Not only does this make more sense, but it’s also something that Microsoft is uniquely positioned to provide. As a long term supplier of back office / on premise software, they’ve already got a foot in the door of many companies data centres. Improvements to Azure Stack and Azure’s IoT offerings allow logic to be moved between Azure’s cloud, to on premise data centres, and even to embedded edge devices.

Azure IoT Edge. is an example of how logic can move between the cloud and edge devices through a single management infrastructure:

  • Run AI at the edge to reduce latency and allow for offline-scenarios
  • Perform analytics and proactive decisions at the edge
  • Move logic from cloud to edge at any time
  • Management of edge devices from a central location
  • Simplify development
  • Reduce bandwidth costs

While these tools are very interesting to me, I have a feeling we’re still a little way off. The innovations here are huge and not to be taken lightly and I expect more to come over the next few years.

Cortana and Bot Framework improvements

One of the more obvious changes is that Cortana has come out of the phone itself and she’s now coming to other devices like the Harman Kardon’s Invoke intelligent speaker. (Yes, this counts as an intelligent edge device!)

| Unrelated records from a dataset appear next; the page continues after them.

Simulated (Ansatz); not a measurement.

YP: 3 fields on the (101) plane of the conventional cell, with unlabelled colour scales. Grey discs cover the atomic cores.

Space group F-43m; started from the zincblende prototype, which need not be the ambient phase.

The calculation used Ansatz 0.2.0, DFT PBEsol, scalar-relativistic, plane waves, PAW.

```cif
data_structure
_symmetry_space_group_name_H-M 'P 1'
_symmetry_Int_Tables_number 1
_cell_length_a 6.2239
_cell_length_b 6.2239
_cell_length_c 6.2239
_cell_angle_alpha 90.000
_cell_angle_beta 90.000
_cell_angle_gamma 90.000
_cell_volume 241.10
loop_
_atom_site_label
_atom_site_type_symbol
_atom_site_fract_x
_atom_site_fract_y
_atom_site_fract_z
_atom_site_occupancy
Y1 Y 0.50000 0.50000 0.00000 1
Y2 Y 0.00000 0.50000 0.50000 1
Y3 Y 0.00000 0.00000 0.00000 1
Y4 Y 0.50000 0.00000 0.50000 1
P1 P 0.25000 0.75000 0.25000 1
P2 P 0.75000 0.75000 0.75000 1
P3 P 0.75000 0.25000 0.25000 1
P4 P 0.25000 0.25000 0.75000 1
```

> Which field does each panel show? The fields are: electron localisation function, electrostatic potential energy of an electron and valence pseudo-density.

General improvements have been made around the Bot Framework too. It’s now easier than ever to use natural language for common actions like taking payments from users.

Cortana Skills have been created to better link Cortana with services built on the Bot Framework and Adaptive Cards make it easy to write interactive cards which work across all platforms.

These integration improvements aside, I’m not convinced Cortana herself is moving fast enough and I’ll have to write up some more of my thoughts in a follow up to last year’s thoughts.

Windows 10 Fall Creators Update

Aside from the stupid name, it looks like there has been a steady progression for the Windows 10 platform.

The update brings a number of much-anticipated features including a cross-device clipboard, pick up where you left off, OneDrive on demand sync, and much more.

One of the best new features was the timeline view, which shows previously used applications across multiple machines. I’m not sure how well this will work for me, so I’m looking forward to getting my hands on it so that I can try it out.

Interestingly, the addition of a few apps to the Windows Store have caused quite a commotion:

  • iTunes – a must-have for iPhone users will be coming to the Windows Store. I don’t use it, but I understand the gravity of what this means to users and the pressure it will apply to Google to bring their apps to the store too.

  • Linux – we’ve had Ubuntu for a year, but now the Windows Subsystem for Linux has been updated to include Fedora and SUSE. Who’d have thought it would be Microsoft to really bring Linux to the desktop?

One of the more impressive apps was Windows Story Remix (the video is worth watching!), which takes advantage of many of the platform and service offerings to include an impressive experience for users who want to create video content with their photos and videos. While this isn’t something I do very often I certainly appreciate how well Windows Story Remix has been executed.

The fall update also brings the long-awaited replacement for the Metro design language…

Fluent Design System 😍

Microsoft’s design system has had a rocky past due the company being forced to drop its “Metro” identity early on in life, and it has hobbled along with the less memorable “Microsoft Design Language” since before Windows 10’s introduction.

Finally, they’ve sorted themselves out and come up with a new name for their design language.

While it is an evolution of the existing Metro principals (see my previous rundown), the new design’s new direction takes into account five key areas:

  • Light
  • Depth
  • Motion
  • Material
  • Scale

Fluent Design is something that really interests me, so I’m going to write more about this in an upcoming post.

Developer Tools, New APIs and much more…

It’s no surprise that there have been a load of improvements around the developer tools and other services too:

  • Visual Studio 2017 for Mac
  • 3rd party integrations for Microsoft Teams
  • .NET Standard 2.0 and XAML Standard 1.0
  • Azure Functions Improvements
  • Much more…

Exciting times!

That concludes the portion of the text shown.